J. D. LeCoq [jdlecoq]
What did you first read? How did you begin to write? Who were the first to read what you wrote?
I used to love to go to the library. History books were my favorites, but humor caught my fancy also. I began to write on notes on 3X5 notecards to put into my regular journal at first. I learned that, if I remember correctly, from Jim Bouton and his book, Ball Four. I was 15 at the time. My first works were read by my family and of course at school in English class.
What is your favorite genre? Can you provide a link to a site where we can read some of your work or learn something about it?
I will write about anything at some point or another. That includes: fiction, non-fiction, humor, politics, history, you name it. I might write about it. So I am all over the spectrum.
What is your creative process like? What happens before sitting down to write?
I don't know if I have a creative process per se. I always carry a small red Moleskine notebook with me. I jot down notes and things I want to remember to expand on later. I use mind-mapping at times to help me out. I will occasionally outline something I write. But most of the time I just jump right into my idea or thought and just write. Plenty times I don't think about what I am going to write. I just sit down and write.

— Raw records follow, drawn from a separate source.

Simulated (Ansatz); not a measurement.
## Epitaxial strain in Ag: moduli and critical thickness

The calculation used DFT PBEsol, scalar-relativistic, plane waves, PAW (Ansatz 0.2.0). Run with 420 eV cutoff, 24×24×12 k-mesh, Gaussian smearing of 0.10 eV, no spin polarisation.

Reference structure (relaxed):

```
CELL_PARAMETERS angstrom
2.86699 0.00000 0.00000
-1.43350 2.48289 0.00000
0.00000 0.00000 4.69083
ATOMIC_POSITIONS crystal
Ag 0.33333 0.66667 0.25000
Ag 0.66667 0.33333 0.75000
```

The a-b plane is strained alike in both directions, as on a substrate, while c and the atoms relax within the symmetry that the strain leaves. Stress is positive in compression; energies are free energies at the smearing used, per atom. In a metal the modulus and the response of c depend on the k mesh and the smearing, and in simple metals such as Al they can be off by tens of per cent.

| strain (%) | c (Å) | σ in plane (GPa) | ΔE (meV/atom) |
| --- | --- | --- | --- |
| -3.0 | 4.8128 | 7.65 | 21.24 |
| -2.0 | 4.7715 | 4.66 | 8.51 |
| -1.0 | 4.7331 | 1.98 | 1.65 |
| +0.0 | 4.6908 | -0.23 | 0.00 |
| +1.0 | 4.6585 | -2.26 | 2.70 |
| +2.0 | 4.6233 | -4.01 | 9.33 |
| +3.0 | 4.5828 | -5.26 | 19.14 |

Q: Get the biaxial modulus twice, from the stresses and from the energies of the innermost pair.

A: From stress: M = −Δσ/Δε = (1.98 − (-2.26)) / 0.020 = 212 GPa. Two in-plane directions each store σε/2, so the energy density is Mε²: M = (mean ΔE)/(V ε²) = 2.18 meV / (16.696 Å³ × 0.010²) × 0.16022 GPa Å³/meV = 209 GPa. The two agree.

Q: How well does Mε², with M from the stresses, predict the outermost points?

What type of reading inspires you to write?
Just about anything can inspire me. I may hear two people talking at lunch. I get a lot of ideas from my Dad who tells me old stories about long time ago. I have worked all over and met a lot of characters. They inspire me. I also have a great imagination and just make a lot of stuff up. Inspiration for me can come from anywhere.
What do you think are the basic ingredients of a story?
The basics of a good story are a great plot and wonderful characters. Without either of those you really don't have a story.
What voice do you find most to your liking: first person or third person?
I do much better with first person. I can put myself in my story then. But I write stories both ways.
What well known writers do you admire most?
Hemingway, Faulkner, James Patterson are a few of the main ones, but I love all writers. Anyone who sits down to write is a person I admire even if they don't do it real well.
What is required for a character to be believable? How do you create yours?
I try to give my characters a conversational tone. That makes readers identify more with them and that makes them more believeable. You can write a Cajun accent into a piece, but Cajuns will use terms and dictate words a little differently than everyone else. So I put that in my writing and it makes the whole body of work more readable and believeable.
Are you equally good at telling stories orally?
You better believe that. I am much better orally.
Deep down inside, who do you write for?
Mainly for me! But I want to leave my family especially my nieces, nephews and great nieced and nephews and on down the line something to remember me by for years and years to come.